All posts by 353624cw

Create Your Own Chocolate

“Customized Chocolate Bars Like No Other”

Have you ever wanted to create your own chocolate bar? Chocri is the worlds first company which allows comsumers to create their own chocolate bar by allowing users to choose from four bases and over 100 toppings. When you read this, you probably think: “I could make that! What is so special about it?” However, most of us can probably not even be bothered to actual create chocolate bars due to the time and effort it takes. This is the unique aspect of Chocri, it makes the process of creating your own chocolate bars fun! Chocri was founded in Berlin, Germany in 2008 by Franz Duge and Michael Bruck and it has been a very successful example is mass customization. In essence, Chocri is an online configurator where customers can design their own chocolate bar which is then produced by Chocri with techniques and costs comparable to mass production.

According to Chocri, the combination of 4 bases and more than 100 topics allows for more than 27 billion combinations. The configuration process of Chocri chocolate bars encompasses the several steps. First, customers have to choose the base of the chocolate bar (dark chocolate, milk chocolate, white chocolate or a combination of the three). Second, customers can add up to five topics. There are six different topping categories: fruit, spices, nuts, confections, decor and grains. In addition, Chocri sometines also includes seasonal categories.

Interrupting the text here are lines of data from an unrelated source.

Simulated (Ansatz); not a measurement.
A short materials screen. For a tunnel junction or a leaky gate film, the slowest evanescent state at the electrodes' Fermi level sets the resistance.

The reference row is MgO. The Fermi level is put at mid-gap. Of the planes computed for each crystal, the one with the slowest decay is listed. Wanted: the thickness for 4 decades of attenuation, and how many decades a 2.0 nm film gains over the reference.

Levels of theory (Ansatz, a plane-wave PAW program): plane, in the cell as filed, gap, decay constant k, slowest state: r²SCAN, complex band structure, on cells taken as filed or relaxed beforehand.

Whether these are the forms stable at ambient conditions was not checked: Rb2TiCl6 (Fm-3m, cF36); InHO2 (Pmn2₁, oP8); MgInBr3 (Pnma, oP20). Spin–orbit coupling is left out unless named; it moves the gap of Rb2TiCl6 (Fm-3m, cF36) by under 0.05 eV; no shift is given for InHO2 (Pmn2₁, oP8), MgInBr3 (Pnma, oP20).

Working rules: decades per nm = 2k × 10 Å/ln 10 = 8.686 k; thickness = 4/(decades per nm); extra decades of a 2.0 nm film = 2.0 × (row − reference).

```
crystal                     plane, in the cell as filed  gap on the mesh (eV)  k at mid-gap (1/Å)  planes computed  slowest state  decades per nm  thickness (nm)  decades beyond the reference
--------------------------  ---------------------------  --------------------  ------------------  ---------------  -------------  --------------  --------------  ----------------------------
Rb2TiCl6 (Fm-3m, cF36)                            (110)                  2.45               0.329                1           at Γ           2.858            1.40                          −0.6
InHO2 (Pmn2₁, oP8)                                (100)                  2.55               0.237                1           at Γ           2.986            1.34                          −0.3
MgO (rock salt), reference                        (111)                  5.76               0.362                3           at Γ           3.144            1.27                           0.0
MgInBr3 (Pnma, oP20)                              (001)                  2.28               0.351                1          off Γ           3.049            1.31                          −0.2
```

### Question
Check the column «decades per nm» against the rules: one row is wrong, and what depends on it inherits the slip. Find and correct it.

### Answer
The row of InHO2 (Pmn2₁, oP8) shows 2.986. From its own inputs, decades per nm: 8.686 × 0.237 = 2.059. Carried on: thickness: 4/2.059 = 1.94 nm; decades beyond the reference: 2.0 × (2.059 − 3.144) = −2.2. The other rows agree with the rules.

The step of choosing toppings is probably a step which a lot of (creative) people will enjoy as it allows customers to explore their creativity. The pictures of the toppings is shown together with the chocolate base to allow the users to see how the final product will look like. This is an important feature for customers creating a present as it shows how good or bad the final product will look like. In addition, clicking on the names of the toppings provides customers with educational and entertaining descriptions (which might inspire customers for the name of their chocolate bar).

However, research has shown that  too much choice can be demotivating. Barry Schwartz (2004) has written a book which is focused on the Paradox of Choice: Why More is Less. In the book, Schwartz argues that eliminating consumer choices can greatly reduce anxiety for shoppers.

Autonomy and Freedom of choice are critical to ourwell being, and choice is critical to freedom and autonomy. Nonetheless, though modern Americans have more choice than any group of people ever has before, and thus, presumably, more freedom and autonomy, we don’t seem to be benefiting from it psychologically.

(Schwartz, 2004)

In the context of Chocri, 27 billion combinations may be too much to handle and it may take the fun out of the configuration process. Moreover, some people need to get inspired first as they find it too difficult to create something from scratch. Therefore, Chocri has a page of recommended creations and top five bar names of the week listed on their blog. Not only can this recommendation page reduce anxiety and inspire less-creative people, it can also form a rewarding prospect for other customers as they see their creations being promoted by Chocri to other people. Recognition is a very powerful reward and can actually be more rewarding than monetary rewards as recognition directly caters to someone intrinsic motivations rather than someone’s extrinsic motivations.

After customers have created their chocolate bars, customers can choose a name for their chocolate bars and have the chocolate bars delivered to their home address. The price range of creating a chocolate bar is between $10 and $15 depending on the chosen toppings. The chocolate bars are delivered in beautiful red boxes which appears to be very professional and maybe even look too good to be opened. Moreover, the bars themselves look very professional. The toppings will be arranged beautifully by Chocri and not just randomly put on the chocolate bars with adds to professional look of the chocolate bar. The boxes also have a code on the etiquette which allows you (or your friends) to re-order your creation.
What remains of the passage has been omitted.